The application reads a lot of different files from AWS S3 and then sends them to some recipients.
Issues:
- Instantly growing number of live threads (it grows untill 1030-1040 threads and then stops at that limit. Almoust all threads are threads to AWS S3 in "parked" state.)
- Instantly growing usage of "OLD" space in the heap. After garbage collection it almoust not getting free.

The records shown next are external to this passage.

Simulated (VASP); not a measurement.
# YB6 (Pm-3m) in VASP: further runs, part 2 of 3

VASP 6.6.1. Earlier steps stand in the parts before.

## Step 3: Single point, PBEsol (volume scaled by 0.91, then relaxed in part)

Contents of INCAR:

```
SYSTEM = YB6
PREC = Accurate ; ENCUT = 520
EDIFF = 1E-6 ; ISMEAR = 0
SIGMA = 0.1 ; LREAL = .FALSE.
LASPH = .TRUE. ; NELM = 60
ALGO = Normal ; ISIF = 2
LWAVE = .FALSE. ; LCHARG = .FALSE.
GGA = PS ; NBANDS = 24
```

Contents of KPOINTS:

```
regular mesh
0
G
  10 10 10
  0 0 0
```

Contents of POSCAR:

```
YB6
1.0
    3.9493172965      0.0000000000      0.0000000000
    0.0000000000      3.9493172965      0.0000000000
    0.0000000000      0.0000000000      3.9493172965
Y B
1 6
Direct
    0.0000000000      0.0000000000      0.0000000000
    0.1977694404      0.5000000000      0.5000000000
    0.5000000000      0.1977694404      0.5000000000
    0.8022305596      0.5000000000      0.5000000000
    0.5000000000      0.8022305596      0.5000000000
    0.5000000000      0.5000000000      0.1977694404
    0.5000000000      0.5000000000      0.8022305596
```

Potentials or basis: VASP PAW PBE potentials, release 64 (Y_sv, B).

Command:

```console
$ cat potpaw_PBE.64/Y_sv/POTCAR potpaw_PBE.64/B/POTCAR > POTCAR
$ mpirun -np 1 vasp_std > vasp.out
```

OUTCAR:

For loading file I use pollEnrich and consumer endpoint of AWS2-S3 component.
Application uses
- Spring Boot 2.4.6
- Apache Camel 3.10.0
- Java 11
Route
from("direct:loadFile")
.routeId("LoadFileRoute")
.pollEnrich()
.method(amazonS3Service, "generateConsumerEndpointUrlForLoadingFile")
.timeout(60000L)
.cacheSize(-1)
.threads().executorService(pollEnrichThreadPool)
.end().id("loadFile");
Endpoint creation
public EndpointConsumerBuilder generateConsumerEndpointUrlForLoadingFile(
@ExchangeProperty(BUCKET) String bucket,
@ExchangeProperty(FILEPATH) String filepath) {
return aws2S3(bucket)
.fileName(filepath)
.deleteAfterRead(false)
.includeBody(true)
.amazonS3Client(amazonS3Client)
.scheduledExecutorService(s3EndpointThreadPool)
.advanced()
.autocloseBody(false);
}
Additionaly I've created 2 different thread pools to check different cases:
@Bean("S3EndpointThreadPool")
public ScheduledExecutorService scheduledExecutorService(CamelContext context) throws Exception {
return context.getExecutorServiceManager()
.newScheduledThreadPool(this, "S3EndpointThreadPool1", 10);
}
@Bean("PollEnrichThreadPool")
public ExecutorService executorService(CamelContext context) throws Exception {
return new ThreadPoolBuilder(context)
.poolSize(10)
.maxPoolSize(10)
.maxQueueSize(Integer.MAX_VALUE)
.build("PollEnrichThreadPool2");
}
Cases that I've tried but they did not affect memory usage in any kind:
- Endpoint without explicitly specified
includeBody
andautocloseBody
params (default values). - Endpoint with
includeBody = true
andautocloseBody = false
- Endpoint with
includeBody = false
andautocloseBody = true
- Endpoint. Add ScheduledExecutorService -
.scheduledExecutorService(s3EndpointThreadPool)
(10 threads) - PollEnrich EIP. Set thread pool PollEnrichThreadPool -
.threads().executorService(pollEnrichThreadPool)
(10 threads) - PollEnrich EIP. Disable caching for URI producers/consumers (
.cacheSize(-1)
) pollEnrich uses dynamic URI for loading files. Basically all URIs are unique and as a main scenario one file ususally read only once.
What am I missing here? Do you have any ideas how to solve these issues?